Conventional wisdom says an all comers list wins the day over the long haul. But times do change…
Hello all. I have been thinking about 6th a lot lately and some of the tournament trends that I have seen. I want to write about the general competitive concept of “midrange” lists and “rock, paper, scissor” lists. Some may point out that this has always been a consideration in the competitive 40K scene. I agree, however, I would like to argue in this article that the increase in viable competitive lists as well as wacky “one tricky pony” unit combinations currently, and will continue to a greater extent as more codex are released, invalidates the relevance of a “midrange” list. Just a friendly FYI: this article is written with the competitive mindset. This is not the only thing that is important about the W40K hobby, nor is it the most important. I just happen to run with a crowd that enjoys, and personally enjoy, this aspect of the hobby the most.
Let us first take a brief look of where we are currently and where we are going as far as competitive tournament list considerations are concerned. I think there are two points a good player considers: What my army must do to win the scenario AND what armies/units my opponent might bring to oppose me.
I think Reece Robbins does a good job of summarizing both of these points in an article he recently wrote about building a good Chaos list. While not the primary focus of his article this small bit below is a prime example of an experienced players’ approach to the two afor mentioned points.

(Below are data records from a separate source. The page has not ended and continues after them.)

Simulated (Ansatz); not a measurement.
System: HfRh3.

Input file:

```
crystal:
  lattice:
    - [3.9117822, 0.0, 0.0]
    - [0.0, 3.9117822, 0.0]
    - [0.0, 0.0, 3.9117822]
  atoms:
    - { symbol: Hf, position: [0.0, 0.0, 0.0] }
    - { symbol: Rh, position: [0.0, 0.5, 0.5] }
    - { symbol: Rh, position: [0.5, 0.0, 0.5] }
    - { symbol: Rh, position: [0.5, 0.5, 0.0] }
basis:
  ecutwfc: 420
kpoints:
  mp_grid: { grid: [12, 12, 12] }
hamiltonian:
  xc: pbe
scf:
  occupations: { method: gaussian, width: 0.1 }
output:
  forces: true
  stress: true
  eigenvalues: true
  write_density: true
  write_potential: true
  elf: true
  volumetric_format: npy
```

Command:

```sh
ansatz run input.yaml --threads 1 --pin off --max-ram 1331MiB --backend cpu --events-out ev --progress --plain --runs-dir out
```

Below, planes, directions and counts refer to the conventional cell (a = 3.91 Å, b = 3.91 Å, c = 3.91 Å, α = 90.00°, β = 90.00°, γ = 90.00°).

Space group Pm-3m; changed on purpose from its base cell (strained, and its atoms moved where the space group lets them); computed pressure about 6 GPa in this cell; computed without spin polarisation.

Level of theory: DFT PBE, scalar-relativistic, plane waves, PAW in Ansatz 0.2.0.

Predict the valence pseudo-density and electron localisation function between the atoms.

So, here’s what I am driving at. In order to stay competitive in 6th ed, you need to be able to do the following things in a true take all comers list:
• Reliably score objectives. 5 of 6 missions are about taking objectives.
• Take on light mech spam. MSU shooty mech lists are alive and well.
• Take on hordes. You need to be able to fight Horde Orks, Gant Farms and horde infantry lists. We’re seeing a lot of no-vehicle lists doing quite well and they’ve always been great spoiler armies.
• Take on heavy infantry. You also need a plan for dealing with Terminators, etc.
• Counter Flyers. Air Force armies are everywhere right now, plan for them or be run over by them.
• Counter Deathstars (yes, they still exist). Harliestar is still brutal, and Paladins, while diminished, are still a very real threat amongst some of the other crazy units out there.
• Take on heavy vehicles. Leman Russes and similar beastly tanks are back in a big way, and if all you’ve got are Auto Cannons and Plasma Guns, kiss your butt goodbye.”
That is a lot of stuff to think about and it seems to be getting larger with each passing tournament, FAQ, and new codex. In the past, the best way to approach handling all of these possibilities was the “midrange” list. A “midrange” list is best described as covering every possible threat that might be encountered and answering every possible mission requirement. The cost for building this list is generally a lack of specialization in any one area (movement, shooting, close combat, trick units, trick tactic) and a lack of specific hard counters to opposing
Here are a few core build around units that capture the essence of a midrange list in 5th edition and somewhat in 6th:
- Grey Hunter. The perfect take-all-comers unit. They shoot pretty well against hordes, can take some decent anti-tank, pretty good cc ability against most stuff, pretty resilient with power armor, and they are easy on roster points pool. Spam them!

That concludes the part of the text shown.